On 2/3/25 1:20 AM, H.J. Lu wrote:
commit 3b9b8d6cfdf59337f4b7ce10ce92a98044b2657b
Author: Surya Kumari Jangala <jskum...@linux.ibm.com>
Date: Tue Jun 25 08:37:49 2024 -0500
ira: Scale save/restore costs of callee save registers with block frequency
scales the cost of saving/restoring a callee-save hard register in epilogue
and prologue with the entry block frequency, which, if not optimizing for
size, is 10000, for all targets. As the result, callee-saved registers
may not be used to preserve local variable values across calls on some
targets, like x86. Add a target hook for the callee-saved register cost
scale in epilogue and prologue used by IRA. The default version of this
target hook returns 1 if optimizing for size, otherwise returns the entry
block frequency. Add an x86 version of this target hook to restore the
old behavior prior to the above commit.
This is a complicated problem resulted in many tries to fix it in some
general way.
In general I am agree with Surya's approach to scale cost of reg
saves/restores somehow. But the general approach, although solved some
problems, also created a lot of new ones. May be because IRA does not
take some other aspects of using callee saved regs. And some of them
were addressed by other patches. e.g. recently proposed by Surya and one
for PR118497.
I also agree with Richard Sandiford's comment that we should avoid
introducing the new hooks for RA and I actually tried to stick to this
policy for a long time. But I don't see another solution to introducing
the new hook in this case. It is hard to figure out generally in RA
that saves/restores will be insns different from ld/st (e.g. x86
push/pop) and that they will be cheaper.
So after some time to think about the patch I decided to approve the RA
part of the patch. I also hope that the work on this problem will
continue (e.g. improving default and target hook implementations and
documentation how to better use it).
We have a lot of tests checking expected code generation (some of them
are wrong, e.g. expecting particular hard regs). But those are small
tests. We should pay more attention to check impact on SPEC for such
patches. It is more time-consuming but it is the right way. A patch can
introduce worse code generation for small test but can be a win for real
applications as ones in SPEC. Any RA in industrial compiler can not
generate optimal code for most cases. So I would not mark such GCC test
failures as P1 PRs.
The RA patch is OK for me for committing it into the trunk. Thank you.

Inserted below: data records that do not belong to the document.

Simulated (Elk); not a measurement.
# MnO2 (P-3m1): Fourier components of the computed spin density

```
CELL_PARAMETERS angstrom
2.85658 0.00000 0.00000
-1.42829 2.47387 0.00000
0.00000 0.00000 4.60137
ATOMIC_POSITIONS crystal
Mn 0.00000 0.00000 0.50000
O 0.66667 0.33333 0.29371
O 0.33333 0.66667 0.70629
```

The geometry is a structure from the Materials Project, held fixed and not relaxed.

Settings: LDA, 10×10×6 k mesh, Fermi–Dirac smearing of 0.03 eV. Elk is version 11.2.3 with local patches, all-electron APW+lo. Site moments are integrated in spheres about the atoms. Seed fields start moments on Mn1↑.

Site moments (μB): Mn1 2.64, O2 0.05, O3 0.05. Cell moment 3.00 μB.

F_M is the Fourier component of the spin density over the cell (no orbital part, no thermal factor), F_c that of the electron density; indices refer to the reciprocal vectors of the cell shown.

PR rtl-optimization/111673
PR rtl-optimization/115932
PR rtl-optimization/116028
PR rtl-optimization/117081
PR rtl-optimization/117082
PR rtl-optimization/118497
* ira-color.cc (assign_hard_reg): Call the target hook for the
callee-saved register cost scale in epilogue and prologue.
* target.def (ira_callee_saved_register_cost_scale): New target
hook.
* targhooks.cc (default_ira_callee_saved_register_cost_scale):
New.
* targhooks.h (default_ira_callee_saved_register_cost_scale):
Likewise.
* config/i386/i386.cc (ix86_ira_callee_saved_register_cost_scale):
New.
(TARGET_IRA_CALLEE_SAVED_REGISTER_COST_SCALE): Likewise.
* doc/tm.texi: Regenerated.
* doc/tm.texi.in (TARGET_IRA_CALLEE_SAVED_REGISTER_COST_SCALE):
New.
Signed-off-by: H.J. Lu <hjl.to...@gmail.com>
---
gcc/config/i386/i386.cc | 11 +++++++++++
gcc/doc/tm.texi | 8 ++++++++
gcc/doc/tm.texi.in | 2 ++
gcc/ira-color.cc | 3 +--
gcc/target.def | 12 ++++++++++++
gcc/targhooks.cc | 8 ++++++++
gcc/targhooks.h | 1 +
7 files changed, 43 insertions(+), 2 deletions(-)
diff --git a/gcc/config/i386/i386.cc b/gcc/config/i386/i386.cc
index f89201684a8..3128973ba79 100644
--- a/gcc/config/i386/i386.cc
+++ b/gcc/config/i386/i386.cc
@@ -20600,6 +20600,14 @@ ix86_class_likely_spilled_p (reg_class_t rclass)
return false;
}
+/* Implement TARGET_IRA_CALLEE_SAVED_REGISTER_COST_SCALE. */
+
+static int
+ix86_ira_callee_saved_register_cost_scale (int)
+{
+ return 1;
+}
+
/* Return true if a set of DST by the expression SRC should be allowed.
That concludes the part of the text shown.